4: 4 seems to the number of assembly-language-computer-like stuff; 4 1-bit flags, etc.

12 is interesting as the result of 16 - 4; eg if you have a 16-bit bitfield, and you need to use 4 of those bits for something, then you have 12 bits left to use for something else.

In powers-of-two-land, 16 is an elaboration of 4 (2^4); also very powers-of-two-sy/computersy

4096 is often found in computers, eg in memory page sizes. 4096 (and sometimes, 256) seem to be regarded as 'the smallest chunk of memory in which you could put something useful'.

2^16 = 65536 is the smallest power of two bitwidth that can really hold a decent amount, the length of lists that aren't 'small' (that is to say, the smallest number of the form 2^(2^n) such that the resulting number of instructions can hold a decently-sized computer program). 65536 to me seems like the powers-of-two equivalent of how some human languages/cultures use specific largish numbers as a placeholders for 'arbitrarily large' (but not necessarily infinite) (eg 10,000: http://www.merriam-webster.com/dictionary/myriad ; various examples of 10,000 in classical Chinese literature). 65536 is the first power of two bit-length that is a reasonable size for the number of memory locations in a general-purpose computer (although if you don't care if the bit-length is a power of 2, 2^12 = 4096 is a reasonable choice).
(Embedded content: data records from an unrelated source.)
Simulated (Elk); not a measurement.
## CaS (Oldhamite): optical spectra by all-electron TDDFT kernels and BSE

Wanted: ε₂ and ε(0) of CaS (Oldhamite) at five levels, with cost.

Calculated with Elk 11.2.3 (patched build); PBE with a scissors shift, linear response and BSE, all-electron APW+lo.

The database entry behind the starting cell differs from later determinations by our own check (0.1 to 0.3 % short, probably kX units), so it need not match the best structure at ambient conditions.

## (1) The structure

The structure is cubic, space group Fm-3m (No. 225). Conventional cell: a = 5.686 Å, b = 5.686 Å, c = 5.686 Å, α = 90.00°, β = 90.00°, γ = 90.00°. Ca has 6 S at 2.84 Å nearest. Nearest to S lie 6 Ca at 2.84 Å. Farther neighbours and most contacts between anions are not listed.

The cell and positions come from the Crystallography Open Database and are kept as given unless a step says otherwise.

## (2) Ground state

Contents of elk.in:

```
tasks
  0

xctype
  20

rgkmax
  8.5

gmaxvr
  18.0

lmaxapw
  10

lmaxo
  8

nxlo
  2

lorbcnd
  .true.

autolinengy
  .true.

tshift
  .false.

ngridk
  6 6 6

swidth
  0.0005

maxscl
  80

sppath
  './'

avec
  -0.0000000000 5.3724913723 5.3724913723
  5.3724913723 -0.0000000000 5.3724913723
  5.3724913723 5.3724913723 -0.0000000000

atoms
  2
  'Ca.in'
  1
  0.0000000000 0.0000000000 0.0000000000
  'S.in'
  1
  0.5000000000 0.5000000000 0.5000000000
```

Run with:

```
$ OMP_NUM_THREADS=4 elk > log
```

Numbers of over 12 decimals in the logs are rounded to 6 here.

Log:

(this sort of reasoning makes you wonder why Unicode didn't make characters fit within 2 bytes; shouldn't 65536 be enough to express ourselves? I'm not very knowledgable about this but my impression is that they initially tried; a Unicode encoding called UCS-2, which uses two bytes, used to be popular; but politically, Unicode had to take the union of all of the characters of all large or powerful human communities, which led to a demand for more than 65536 code points; note that this is different from saying that 65536 isnt enought to form an alphabet, this is saying that 65536 isnt enough to encode all alphabets that through historical accident have been created so far and still seem important today (note: some ideogram languages do have more than 65536 ideograms, but perhaps not much more (i heard 70,000 for Chinese once), and i bet many of these are not in active use outside of proper names). To this day, the "BMP" or Basic Multilingual Plane, which is the first 65536 unicode code points, is often talked about.)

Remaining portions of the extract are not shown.